Seth Cook (seth.cook@iied.org) is senior researcher in IIED's Natural Resources research group

The fruit market is dominated by a small number of varieties that can withstand long distance shipping and meet supermarket demands for uniformity (Photo: Dirk Loop, Creative Commons via Flickr)

The Itanoní Antojeria y Tortilleria in Oaxaca, Mexico may seem like an ordinary restaurant, but it's places like these that could be just what's needed to reclaim diversity in our fields, and on our plates. The restaurant makes its tortillas from eight different maize varieties sourced directly from local farmers and stone-ground by the cooks. 

Restaurants such as these – along with a growing assortment of similar initiatives, from farmers' markets to box schemes and heritage seed-saving efforts – are an urgently needed antidote to the seemingly inexorable momentum towards standardisation and uniformity in farming over the past few decades. 

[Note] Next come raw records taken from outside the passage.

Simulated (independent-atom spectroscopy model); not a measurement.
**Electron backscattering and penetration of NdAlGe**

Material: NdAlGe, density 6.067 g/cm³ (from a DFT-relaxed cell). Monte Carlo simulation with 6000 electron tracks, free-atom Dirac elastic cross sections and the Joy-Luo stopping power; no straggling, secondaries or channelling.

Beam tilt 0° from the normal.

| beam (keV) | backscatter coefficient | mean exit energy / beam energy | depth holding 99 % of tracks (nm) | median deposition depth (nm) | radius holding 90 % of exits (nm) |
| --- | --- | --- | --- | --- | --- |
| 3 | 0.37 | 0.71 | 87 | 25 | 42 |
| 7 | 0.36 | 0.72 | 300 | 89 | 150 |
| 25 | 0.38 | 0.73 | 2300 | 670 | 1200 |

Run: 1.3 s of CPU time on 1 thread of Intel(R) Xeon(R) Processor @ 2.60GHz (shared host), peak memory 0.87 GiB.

Much of the food produced today is grown in monocultures – vast fields of a single crop – that make it easier to mechanise planting and harvesting, while meeting imperatives to maximise profits in competitive markets. 

Supermarket demands for standardisation in shipping, packaging and display put a premium on produce that is uniform in shape and appearance. Producers are under pressure to focus on a small number of crop varieties that meet these criteria – those that do not are rejected.

Appearance and high-performance dominates

The fruit market epitomises the dominance of a small number of varieties, favoured for their appearance and ability to withstand long distance shipping. There are more than 1,000 banana varieties in the world, but just one variety – the Cavendish – accounts for 95 per cent of the global banana export market.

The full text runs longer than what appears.